In this series of articles, we have been considering patent arbitration. We began with what types of patent-related cases are most suitable for arbitration. We then considered whether arbitration was likely to be a good idea in a given context and, if so, how to most effectively assure the case will be arbitrated. We then looked into the arbitration process itself, from the demand through the hearing, and on to the award and enforcement of or challenges to the award. We covered a lot of ground and considered many details of the process.
It’s not that complicated
But I am a little concerned that, by devoting many articles to procedures, details and possible issues, I may have created the impression that patent arbitration is as complicated as patent litigation. I hope not, because it isn’t.
The real advantage of patent arbitration is that it avoids complication. Done right, it provides an efficient and effective way to resolve patent disputes in a way that allows you to focus on the merits of the situation rather than procedural wrangling and motions.
Getting to the merits
And that’s the real key here. In a typical patent arbitration, done right, will spend about ten percent of your energy and time on the procedural aspects of your case and the rest on the merits.
If the critical thing in your case is claim construction, for example, you should be able to use the flexibility of arbitration to focus time and energy on that. I recently had a patent arbitration where claim construction was critical. One construction would mean royalties would be due. The other would mean no royalties were die. So we focused our discovery and presentation on that and resolved the case on that basis. The case was important, but did not involve millions of dollars. Focus on the key issues and resolving the case efficiently was just the right thing to do.
The crucial issue in your next dispute may be patent validity, proper interpretation of a license agreement, or whether royalties were properly computed and paid.
Working with an experienced arbitrator well-grounded in patent law, you can focus your discovery and energy on what is important.
Or it may be that you need the whole panoply of procedures including infringement charts, claim construction, invalidity contentions, damage reports, etc. If so, guided by the supplementary patent arbitration rules, you can accomplish all that too. But you will not have to wait in line behind criminal cases and all the other matters going on at a crowded courthouse.
The point is, if you have a well-drafted arbitration clause, pick a skillful arbitrator, and provide useful input to help create a process that makes sense, you will be able to focus on the real issues in the case. Then you can stop worrying about procedural concerns and get to the merits of the case.

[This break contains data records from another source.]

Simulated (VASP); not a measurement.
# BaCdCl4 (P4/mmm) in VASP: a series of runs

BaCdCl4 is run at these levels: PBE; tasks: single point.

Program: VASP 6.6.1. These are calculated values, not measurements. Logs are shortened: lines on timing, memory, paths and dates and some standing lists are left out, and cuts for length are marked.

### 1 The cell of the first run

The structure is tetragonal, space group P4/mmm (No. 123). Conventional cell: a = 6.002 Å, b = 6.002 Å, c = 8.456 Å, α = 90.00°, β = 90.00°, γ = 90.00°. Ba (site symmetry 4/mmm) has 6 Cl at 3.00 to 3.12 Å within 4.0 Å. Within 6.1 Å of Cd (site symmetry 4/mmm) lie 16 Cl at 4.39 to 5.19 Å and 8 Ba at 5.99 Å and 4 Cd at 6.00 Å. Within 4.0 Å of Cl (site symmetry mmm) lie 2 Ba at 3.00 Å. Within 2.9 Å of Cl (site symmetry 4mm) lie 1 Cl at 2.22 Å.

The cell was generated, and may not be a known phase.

Good case preparation and presentation remain critical
That is not to say that you don’t need to present a good case. You will need to analyze the matter and do whatever you must to gather the right facts, create cogent legal arguments, and present the case in a convincing way. You’ll still need to prepare witnesses, present critical exhibits, do thoughtful cross-examinations, present good arguments, and do all the things you do in any other case. But you can normally forego the many procedural motions and focus on the case itself.
You will be able to concentrate primarily on presenting your case to someone who has spent years analyzing disputes like yours. This allows you to work at a sophisticated level.
And that is one of the real advantages of patent arbitration.